In news– To promote the use of NavIC, the Indian version of GPS, the Indian Space Research Organisation (ISRO) will introduce the L1 frequency in all its future satellites.
The L1 frequency for NavIC-
- As per ministry of Science and Technology, the next satellites, starting from NVS-01 onwards, will have an L1 band for civilian navigational use.
- The seven satellites in the NavIC constellation so far use two frequencies for providing positioning data — the L5 and S bands.
- The new satellites NVS-01 onwards, meant to replace these satellites, will also have L1 frequency.
- L1 sends a navigation message at 1575.42 MHz, the coarse acquisition C/A code (which is open to the public), and an encrypted precision (P) code known as the P(Y) code (restricted access).
- The L1 is the oldest and most established GPS signals, which even the less sophisticated, civilian-use devices such as smartwatches are capable of receiving.
- Thus, with this band, the use of NavIC in civilian-use gadgets can go up.
About ‘NAVigation with the Indian Constellation’ (NavIC)-
- NavIC is India’s homegrown alternative to GPS. Developed by ISRO, the navigation satellite system was first approved in 2006 at a cost of $174 million, but became operational only by 2018. At present, it consists of eight satellites, covering the whole of India and up to 1,500 km from its boundaries.

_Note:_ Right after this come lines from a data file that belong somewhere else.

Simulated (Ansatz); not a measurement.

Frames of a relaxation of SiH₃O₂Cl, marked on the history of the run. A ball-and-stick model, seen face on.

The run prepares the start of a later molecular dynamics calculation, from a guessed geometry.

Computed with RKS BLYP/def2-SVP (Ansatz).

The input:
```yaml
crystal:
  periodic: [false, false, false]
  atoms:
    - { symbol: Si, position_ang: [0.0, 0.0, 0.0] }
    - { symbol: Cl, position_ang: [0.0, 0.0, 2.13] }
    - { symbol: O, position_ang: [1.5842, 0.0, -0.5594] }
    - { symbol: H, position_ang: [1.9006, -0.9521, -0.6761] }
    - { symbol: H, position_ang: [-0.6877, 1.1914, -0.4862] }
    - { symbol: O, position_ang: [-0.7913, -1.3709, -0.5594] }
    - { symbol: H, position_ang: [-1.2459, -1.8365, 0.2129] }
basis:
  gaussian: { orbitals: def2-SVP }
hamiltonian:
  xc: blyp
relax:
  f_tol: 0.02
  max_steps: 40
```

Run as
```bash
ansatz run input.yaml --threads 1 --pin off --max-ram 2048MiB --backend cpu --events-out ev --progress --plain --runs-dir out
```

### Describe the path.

- NavIC is mainly being used in public vehicle tracking, to provide emergency warning alerts to fishermen venturing into the deep sea, and for tracking data related to natural disasters.
- Apart from the US-owned GPS, the other prominent navigation systems are Galileo from the European Union, Russia-owned GLONASS and China’s Beidou. QZSS, operated by Japan, is another regional navigation system covering Asia-Oceania region.